Tuesday, February 06, 2024

Molli and Max in the Future

In the future, you might have your own personal spaceship or a mecha robot suit, but there are still plenty of annoying people around to bother you. At least this irritating duo self-selects their own company, which should make them easier to avoid. They are supposed to be a futuristic “Harry and Sally,” but they should get together to prevent innocent people getting stuck with them. The future sure is verbose in director-screenwriter Michael Lukk Litwak’s Molli and Max in the Future, opening Friday in theaters.

Molli and Max sort of have a meet-cute in an asteroid belt. Technically, he crashed his ship and had no insurance, but they still start hanging out. Right from the start, he maybe sort of feels something for her, but they decide to friend zone each other, before she joins a space cult.

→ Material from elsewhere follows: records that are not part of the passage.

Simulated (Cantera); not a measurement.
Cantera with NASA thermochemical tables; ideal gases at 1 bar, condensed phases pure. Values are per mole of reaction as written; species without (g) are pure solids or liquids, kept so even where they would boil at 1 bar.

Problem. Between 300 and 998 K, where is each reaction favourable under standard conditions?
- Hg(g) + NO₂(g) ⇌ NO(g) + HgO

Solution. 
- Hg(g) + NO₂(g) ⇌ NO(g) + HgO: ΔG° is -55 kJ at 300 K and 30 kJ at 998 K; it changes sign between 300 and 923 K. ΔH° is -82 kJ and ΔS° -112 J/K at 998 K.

The next time they meet, it is kind of awkward, because she is involved with her creepy space deity and he has become a famous mecha robot gladiator. Of course, neither is happy with their choices and both realize it thanks to their reunion.

If any of that sounds funny, it is because you didn’t have to listen to them explaining it. That is what they do: talk and talk and talk. In addition to their personal lives, they also discuss the genocide of the fish people. Even though Max looks human, he is part fish person, so it understandably disturbs him when Turboschmuck, a candidate for Galactic Emperor, advocates another round of mass murder.

Presumably, Turboschmuck was intended to satirize Trump, but jokes about genocide (ha ha, geocide, super funny) land quite differently after the 10/7 terrorist attack. Trump is a disaster, but at least he is not chanting genocidal slogans like “from the river to the sea.” Anti-Semitic hatred and violence has exploded post-10/7, which really casts a pall over these tongue-in-cheek bits.

Beyond that, it is hard to tell whether Litwak was deliberate going for a campy ultra-DIY-Ed Wood look, or if
Molli and Max was simply cobbled together on the cheap. It is a problem that viewers have to guess. Regardless, all the mumblecore chatter gets to be like fingernails across a blackboard.

Zosia Mamet (daughter of the great playwright) and Aristotle Athari have zero chemistry as the title characters. Again, it is possible that is part of the “joke,” but viewers still must sit through their neurotic musings and aimless conversations. Everything just feels off in terms of tone and tempo.

Sitting through this film is a real chore. Some very talented people contributed as cast and crew, but somehow it just all went awry. Oh well, sometimes that happens. Better luck next time everybody. Not recommended,
Molli and Max in the Future opens Friday (2/9) in New York at the Cinema Village.